Wednesday, October 20, 2010

Increasing Efficiency in Team Meetings: The Importance of Asking the Right Questions

Part 1 of 5 on the Power of Asking Questions

Bernice Moore-Valdez

Without questions, meetings rapidly degenerate into posturing and positioning. One point of view is countered by another point of view. Sometimes the points are in opposition; sometimes they are points about completely different tracks that never come together.

To come to some kind of shared understanding and agreement that endures longer than the life of the meeting, posturing doesn’t help. Someone makes a point; some people nod with agreement, and maybe they agree, maybe they disagree, but you won’t find out what they really think in the meeting. Some people just keep their mouths shut, keeping their opinions to themselves. When people walk out of meetings shaking their heads, the lack of agreement is tangible. Sometimes the lack of agreement shows up at the water cooler.

Where it shows up and really hurts is when a group has important work to do that requires collaboration and everyone has a good opinion, but no one is asking questions like:

"What will get in our way?”
“How do you think this solution will work?”
“What do we agree about?”
“What are our areas of disagreement?”
“How did you arrive at that solution?”

All the opinions can be intimidating, especially when people with power have strong points of view and don’t understand that they also need to listen to get a different perspective on things.

I have worked with teams that argue their way to missed deadlines, overrun budgets, and team conflict. All the finger-pointing in the world can’t dig some groups out of the hole they are digging themselves by not seeking agreement, but by plowing ahead with multiple disagreeing points of view without asking questions that help to move a group closer to shared understanding. One team I knew with critical responsibility for developing software that was essential for the next generation of products disagreed their way to failure.
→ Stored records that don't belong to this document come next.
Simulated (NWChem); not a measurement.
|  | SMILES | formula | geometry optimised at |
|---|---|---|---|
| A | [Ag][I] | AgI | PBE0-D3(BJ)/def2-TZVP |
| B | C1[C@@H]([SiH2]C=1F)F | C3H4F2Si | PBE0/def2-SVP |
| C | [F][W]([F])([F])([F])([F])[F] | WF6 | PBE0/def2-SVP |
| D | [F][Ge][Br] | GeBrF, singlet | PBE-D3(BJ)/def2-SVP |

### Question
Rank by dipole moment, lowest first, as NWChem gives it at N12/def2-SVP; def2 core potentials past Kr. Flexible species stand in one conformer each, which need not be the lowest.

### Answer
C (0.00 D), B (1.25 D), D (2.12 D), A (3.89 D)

It is easy to point fingers; it is easy to believe in your own rightness and to get mad at the people who disagree. But when we have complex work to do and we really need to understand how to accomplish it, if we don’t ask questions, we don’t go in the same direction.

Is it important to go in the same direction? Silly question. In this age of “doing more with less,” the “new normal,” has us stretched pretty thin. Being courageous enough to ask a question to help people understand things the same way is important for creating alignment. Without it, it’s just another lousy meeting. We leave the meeting and do work arounds as best we can, trying to do what we think is needed from the best knowledge and understanding we have.

We all have good intentions. We all have good opinions. What we need to develop is the ability to ask the questions that move us and others toward shared understanding. When our collective intelligence gets cooking, no feat is too challenging. When our intelligence is isolated in our own heads that are full of opinions, the group’s IQ plummets.

Many of us have battle scars from trying to help groups be productive and work together better. Questions work most of the time; but every situation and group is different. Complexities abound. Without good questions, the complexities become disjointed. When questions open the space up for listening, the multiplicity of viewpoints alive in each moment can begin to sparkle and gain a laser focus.

Ask a question. Make it simple. Seek to understand, not to make a point. See what happens. Tell me how it goes.